Republican Advertisement Backfires

Democrat Michael Acuri is running against Republican Ray Meier in upstate New York for a Congressional seat. As Election Day nears, the campaigns appear to be heating up with Republicans running a controversial advertisement that several television stations are refusing to air. According to an AP story:

“It seemed like a “gotcha” moment for Republicans in one of the most closely watched congressional races in the country: catching the Democratic candidate calling a sex phone line and billing the call to the local taxpayers. Now it may backfire on the Republicans.”

According to Acuri, Oneida County District Attorney, the two-year-old phone call was a wrong number. In fact, it was immediately followed by a call to the state Department of Criminal Justice with the same last seven digits. It could have even been dialed by an aide. And the phone call cost taxpayers a whopping total of $1.25.

In response to the discovery of the telephone call:

”The national GOP campaign office started airing an ad Friday that showed Arcuri leering at the silhouette of a dancing woman who says, ''Hi, sexy. You've reached the live, one-on-one fantasy line.”

According to the article, Acuri is threatening a lawsuit. Seven television stations in Syracuse, Utica, and Binghamton refused to run the advertisement.
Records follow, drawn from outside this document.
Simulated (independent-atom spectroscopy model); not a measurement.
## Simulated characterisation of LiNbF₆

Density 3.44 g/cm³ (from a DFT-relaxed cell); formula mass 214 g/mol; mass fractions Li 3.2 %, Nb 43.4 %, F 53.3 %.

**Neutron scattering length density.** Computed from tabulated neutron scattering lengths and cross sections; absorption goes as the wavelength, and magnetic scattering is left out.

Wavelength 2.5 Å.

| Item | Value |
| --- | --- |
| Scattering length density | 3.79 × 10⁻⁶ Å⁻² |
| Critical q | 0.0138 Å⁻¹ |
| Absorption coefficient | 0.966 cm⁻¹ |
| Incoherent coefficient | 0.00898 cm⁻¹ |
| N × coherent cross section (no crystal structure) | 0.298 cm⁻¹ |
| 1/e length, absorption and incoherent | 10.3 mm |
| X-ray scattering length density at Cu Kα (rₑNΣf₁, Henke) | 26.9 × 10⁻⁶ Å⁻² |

I’m curious if it is ethical for television stations to refuse to run campaign commercials? Does it show bias on the part of the station? Did they believe the ad to be defamatory? Untrue? Does this imply bias? Were they afraid of being sued? Or did they exercise sound judgment? Would they have run an equally negative ad from the Democrats? Or were they following some company policy?

If I was a newspaper editor, I don’t know if I would run a similar advertisement. The telephone call appears to be an honest mistake and the advertisement is therefore misleading. Yet when you decide what you will and won’t run you enter subjective, murky territory. Where do you draw the line? And should you?